Stakeholders are telling the Midwest Independent Transmission System Operator (MISO) that if adequate transmission were in place in the heartland, new developments of both coal-fired and wind-powered generation would occur, but for now there is insufficient transmission to keep up with new generating plants coming online in the region, a top official with MISO said last Wednesday.

“In general, if you look at it relative to the needs, limited transmission has been built for decades,” said MISO President James Torgerson. Constraints exist for delivery of both renewable and nonrewable resources in the Midwest, Torgerson said in comments made at a FERC Midwest energy infrastructure conference in Chicago. “Particularly, for new development located in remoter, congested areas,” he noted.

“We’re seeing several congested areas where new requests will not be accommodated without significant new transmission,” Torgerson said. “Currently, our queue has 144 active interconnection requests — and this does not include the Grid American companies — that total 48,000 MW,” Torgerson said.

“Stakeholders have told us that if transmission were in place, we would see developments of new coal and wind that tends to be located more remotely from load centers, and this would increase fuel diversity,” the MISO official told the conference. Indeed, the American Wind Energy Association has plans for wind development in the Midwest that includes projections of as much as 10,000 MW that could be available to markets in the region.

Meanwhile, another panel at the conference examined energy transfer issues between the U.S. and Canada. The roundtable discussion looked at infrastructure constraints and improvements needed in energy supply and transmission between the U.S. and Canada.

Manitoba Hydro’s Ron Mazur said that a lot of the transmission constraints that exist in the system inhibiting additional power exports from Manitoba into the U.S. are constraints that are primarily further south of the Canadian-U.S. border. “Getting beyond the Minneapolis area, from our aspect, is certainly difficult and there’s a lot of competition for the transmission system.”

According to Mazur, there’s about 4,000 MW to 5,000 MW of economically and environmentally developable hydro power that remains available. “However, that development would require major interconnections into the U.S. or into our neighboring provinces and those interconnections coming into the Midwest would at least have to get up to Minneapolis, but perhaps further.”

In order to accomplish and invest “in this type of climate, we think we’d need some long-term power sales agreements, with some certainty in that investment,” Mazur said. In addition, the Manitoba Hydro official said with any additional transmission that might be built, the company “would need to be able to have some indication that we could be able to use it for the generation we’d develop.”

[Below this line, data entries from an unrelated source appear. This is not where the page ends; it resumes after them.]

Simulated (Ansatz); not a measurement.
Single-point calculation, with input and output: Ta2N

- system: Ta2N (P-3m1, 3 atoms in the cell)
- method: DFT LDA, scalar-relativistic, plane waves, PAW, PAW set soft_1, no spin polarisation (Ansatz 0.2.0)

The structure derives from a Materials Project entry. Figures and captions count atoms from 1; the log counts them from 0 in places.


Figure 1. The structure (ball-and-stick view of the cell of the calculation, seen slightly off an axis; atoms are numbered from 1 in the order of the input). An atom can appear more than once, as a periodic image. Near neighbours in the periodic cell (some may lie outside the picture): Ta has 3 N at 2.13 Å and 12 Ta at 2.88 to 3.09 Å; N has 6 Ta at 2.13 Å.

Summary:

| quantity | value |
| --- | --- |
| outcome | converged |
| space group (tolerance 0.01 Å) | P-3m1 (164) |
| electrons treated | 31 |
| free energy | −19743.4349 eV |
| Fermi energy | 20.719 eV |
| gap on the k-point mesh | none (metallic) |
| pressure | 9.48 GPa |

Manitoba Hydro’s interconnection capability south to the U.S. is about 2,100 MW. “East and West, to our neighboring provinces, it’s considerably less in the order of 300 MW.” Mazur said that Manitoba Hydro supplies approximately 10% of Minnesota’s energy needs.

The company has a coordination agreement with MISO that “makes Manitoba Hydro look like a MISO member from a tariff perspective,” the Manitoba Hydro executive went on to note. “We believe that through the coordination agreement between Manitoba Hydro and MISO, seams issues are virtually eliminated,” Mazur said.